UK gas and power prices have increased today compared to last night’s close, according to npower’s daily market report.
Sam Hill from the Optimisation Desk said: “This is on the back of oil prices which have pushed up back above $49/bbl (£33.8/bbl).”
On the gas system, the linepack is forecast 1.5mcm short.
Langeled flows from Norway are at more than 30mcm and exports through the UK Interconnector are at 33mcm.
South Hook LNG send-out is at 37mcm.
Mr Hill added: “Temperatures for the UK are forecast to steadily increase above seasonal normal levels as we head into June. As you may know during the winter months last year and into this year we experienced the effects of the global weather phenomenon El Nino, which saw the warmest December on record.
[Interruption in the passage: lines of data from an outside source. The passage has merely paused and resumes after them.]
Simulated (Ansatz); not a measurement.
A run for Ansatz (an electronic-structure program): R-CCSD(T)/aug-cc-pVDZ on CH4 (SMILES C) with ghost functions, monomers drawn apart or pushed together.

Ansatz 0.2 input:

“What often follows this is the La Nina weather pattern. This brings with it cooler temperatures and curtailed wind speeds. The Met Office believe this may be a possibility for this winter. If this is the case electricity prices may rise as demand increases and wind generation reduces tightening margins.”
On the power system, the peak margin is under 11GW due to a fall of imports through the French interconnector which is at half of its capacity.
The Dutch one continues importing at full capacity.
Wind is generating below 2GW and gas-fired power generation is at 18GW providing 52% of the energy mix.
Brent oil is trading at 49.2/bbl (£33.9/bbl).
Mr Hill went on: “This is being driven by expectations that US crude stockpiles will fall when inventory data is announced later today. Any sign of reduced production in a climate with security of supply issues will see prices push up, although the size of the supply glut will have its part in taking prices in the opposite direction.”
The pound is valued at €1.31, its highest level since January.